Asymmetric Multi Processing (AMP) refers to heterogeneous cores, heterogeneous software for each core or both. A Multi Core system has multiple CPUs, each of which may be a different architecture (heterogeneous multicore) or can be the same (homogeneous multicore).

Also, each core in a multicore system can run the same or different software. If cores are different (heterogeneous) software will be different too, resulting in Asymmetric Multi Processing (AMP).

Most homogeneous systems use an Symmetric Multi Processing (SMP) software architecture, where a single operating system instance treats all processors equally, but an AMP architecture is also possible using heterogeneous software.

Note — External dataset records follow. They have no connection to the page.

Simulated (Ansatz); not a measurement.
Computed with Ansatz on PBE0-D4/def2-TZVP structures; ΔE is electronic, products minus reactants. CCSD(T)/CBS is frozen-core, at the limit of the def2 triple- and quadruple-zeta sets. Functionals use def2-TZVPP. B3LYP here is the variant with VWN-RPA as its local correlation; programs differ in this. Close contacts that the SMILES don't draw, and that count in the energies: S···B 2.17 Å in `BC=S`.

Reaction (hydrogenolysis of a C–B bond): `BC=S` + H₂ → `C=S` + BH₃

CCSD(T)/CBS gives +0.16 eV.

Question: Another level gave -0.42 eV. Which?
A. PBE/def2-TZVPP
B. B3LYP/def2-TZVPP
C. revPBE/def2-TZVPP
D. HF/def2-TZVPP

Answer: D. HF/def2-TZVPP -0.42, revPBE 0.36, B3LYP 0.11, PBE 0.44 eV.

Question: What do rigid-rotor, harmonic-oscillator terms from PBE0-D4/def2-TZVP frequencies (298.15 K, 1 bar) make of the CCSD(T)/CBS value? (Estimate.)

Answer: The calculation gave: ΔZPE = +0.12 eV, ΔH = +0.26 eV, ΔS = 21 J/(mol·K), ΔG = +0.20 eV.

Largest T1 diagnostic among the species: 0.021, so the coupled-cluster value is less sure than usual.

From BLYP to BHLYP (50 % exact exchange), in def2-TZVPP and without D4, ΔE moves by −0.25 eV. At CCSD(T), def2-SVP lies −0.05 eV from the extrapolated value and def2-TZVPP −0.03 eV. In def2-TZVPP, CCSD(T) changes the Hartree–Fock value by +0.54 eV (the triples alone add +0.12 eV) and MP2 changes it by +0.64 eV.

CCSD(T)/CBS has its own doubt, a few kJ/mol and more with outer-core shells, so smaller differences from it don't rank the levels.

In many cases an AMP system is dessirable to get a real time (deterministic) operation without losing the benefits of an OS, for example: bare-metal or RTOS apps running on same cores and remainig cores running Linux.

An AMP system involves:

Multicore system (homogeneous or heterogeneous)
Heterogeneous software
Separate address space (program and data)
Communication facility between the CPUs

Read more about Asymmetric Multi Processing (AMP):

https://en.wikipedia.org/wiki/Asymmetric_multiprocessing

OpenAMP

http://www.multicore-association.org/workgroup/oamp.php

ToDo

In an AMP system shared resources are bottlenecks, in my examples bare-metal apps only use a GPIO port and Linux all other reources, avoiding access conflicts. In more complex aplications a beter resource access must be implemented.
Look at OpenAMP for an standard framework for LCM, IPC and resource sharing.

Life Cycle Management for bare metal must be improved, an idea is to use a no returning interrupt like reset. It needs MMU management in order to remap individual Core exception vectors.

Cross debug is also desirable, like to use OpenOCD from Linux to contact a remote gdb stub on bare-metal. May use rpi_stub, replacing UART comms with mailboxes or shared memory IPC.